The basic problem is that any measure to cut the powers of the Lords has to be approved by, er, the House of Lords. And should peers reject the proposals, the Government could only over-ride them through the cumbersome means of the Parliament Act. Thus the same Lords reform bill would have to be passed by MPs two years running, to become law. There is no real consensus in the Commons about how to reform the Upper House and that would become painfully clear, whatever scheme was laid before it. By immemorial convention, constitutional measures are debated in detail by a committee of the whole House, and to bring the Parliament Act into play, that process would have to be gone through twice. That means two years in which, potentially, weeks of Commons time was devoted to debating constitutional arcana.

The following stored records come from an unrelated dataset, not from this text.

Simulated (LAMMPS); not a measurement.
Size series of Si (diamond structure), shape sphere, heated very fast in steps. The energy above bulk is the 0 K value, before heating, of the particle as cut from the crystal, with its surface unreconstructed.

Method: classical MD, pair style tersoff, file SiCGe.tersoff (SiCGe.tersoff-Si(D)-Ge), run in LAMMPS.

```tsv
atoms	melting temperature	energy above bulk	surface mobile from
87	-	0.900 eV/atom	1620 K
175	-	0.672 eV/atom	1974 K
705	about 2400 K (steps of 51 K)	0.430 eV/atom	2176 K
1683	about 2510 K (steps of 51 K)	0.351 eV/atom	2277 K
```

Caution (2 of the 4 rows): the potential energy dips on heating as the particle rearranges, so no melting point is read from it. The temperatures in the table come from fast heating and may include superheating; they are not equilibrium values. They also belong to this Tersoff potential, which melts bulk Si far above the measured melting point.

"Oh but it can be kept manageable by timetabling the committee stage." Really? Without that elusive consensus about the shape of Lords reform, there's a good chance that, for any given reform proposal, enough Conservative MPs would oppose a timetable motion, allowing it to be defeated and tipping the government into the prospect of an open-ended committee stage, lasting for months, not weeks. It was this that caused the Coalition to abandon the Clegg Lords Reform Bill, and it could well happen again. Labour played Clegg pretty mercilessly and seem unlikely to be more sympathetic to any Conservative proposal. No Labour government has ever had a majority in the Lords, and their MPs think the government should suck these defeats up, just as Tony Blair and his predecessors had to. And let's not even think about the consequences for government legislation if peers were really riled.

So, if a Lords reform bill of some kind is a politically expensive and difficult exercise, what about creating a new wave of Tory peers to swamp the opposition parties? That would mean more than a hundred. Again, that is difficult, for different reasons. For a start the government has created a lot of new Tory peers already, new noble Lords are being introduced to the House at the rate of four or so a week, there are four more due next week. And it's not a done deal that the Queen would simply create as many peers as the prime minister wanted, even if the Crown is not quite as independent as it was the last time that option was proposed by a prime minister.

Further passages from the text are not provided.